THROWING himself into tackles, breaking up play, displaying fierce determination and being a general nuisance makes Leon Scott the archetypal battling midfielder.
If there’s a ball to be won he’ll be there with a crunching tackle, and you wouldn’t want to be on the wrong end of the Darlington midfielder’s physical approach.
Just ask Lewis Dodds. The Spennymoor Town midfielder was floored after being on the receiving end of a bruising challenge bordering on dismissal territory early in Wednesday’s play-off semi-final. In a competitive game with lots at stake, Scott had been first to make his mark.
Darlington went on to win a pulsating tie 3-2 and will face Bamber Bridge in the play-off final today at a sold out Heritage Park.

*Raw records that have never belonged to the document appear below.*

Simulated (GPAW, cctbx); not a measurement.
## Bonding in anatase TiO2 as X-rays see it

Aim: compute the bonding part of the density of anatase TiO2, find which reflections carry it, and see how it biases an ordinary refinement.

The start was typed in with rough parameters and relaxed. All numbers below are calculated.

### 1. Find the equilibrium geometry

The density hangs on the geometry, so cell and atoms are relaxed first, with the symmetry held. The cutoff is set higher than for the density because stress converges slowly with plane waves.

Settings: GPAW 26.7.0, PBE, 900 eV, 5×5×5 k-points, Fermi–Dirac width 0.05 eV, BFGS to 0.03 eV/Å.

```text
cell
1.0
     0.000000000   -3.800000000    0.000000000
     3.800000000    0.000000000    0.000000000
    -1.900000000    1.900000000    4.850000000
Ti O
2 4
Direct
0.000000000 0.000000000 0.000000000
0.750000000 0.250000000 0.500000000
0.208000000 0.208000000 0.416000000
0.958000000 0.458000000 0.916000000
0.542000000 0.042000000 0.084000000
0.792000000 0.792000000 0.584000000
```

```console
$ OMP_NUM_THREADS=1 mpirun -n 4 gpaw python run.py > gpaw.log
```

“I’ve got my role, I get told what to do and every time I’m out there I give 110 per cent,” said Scott, Quakers’ vice-captain and sure to start today’s promotion decider.
“I do the best I can. I try to tackle and break things up and move the ball on. I keep my game basic and let the players further forward do the business.”
There remains a place in the game for an abrasive outlook, certainly in non-league, yet, Teessider Scott is something of an enigma. For all the blood and thunder, his abrasive style contrasts with his life away from the pitch.
His day job sees him take care of young adults in Middlesbrough with autism and down’s syndrome, employed by a company called ubu to offer specialist health and social support.
It doesn’t take long in Scott’s company to realise he cares deeply about his role. He brings George Fallows to every home game, a young adult with learning disabilities.
“He loves it, he really enjoys football and the banter with the lads, it makes his day by meeting everyone and chatting away.”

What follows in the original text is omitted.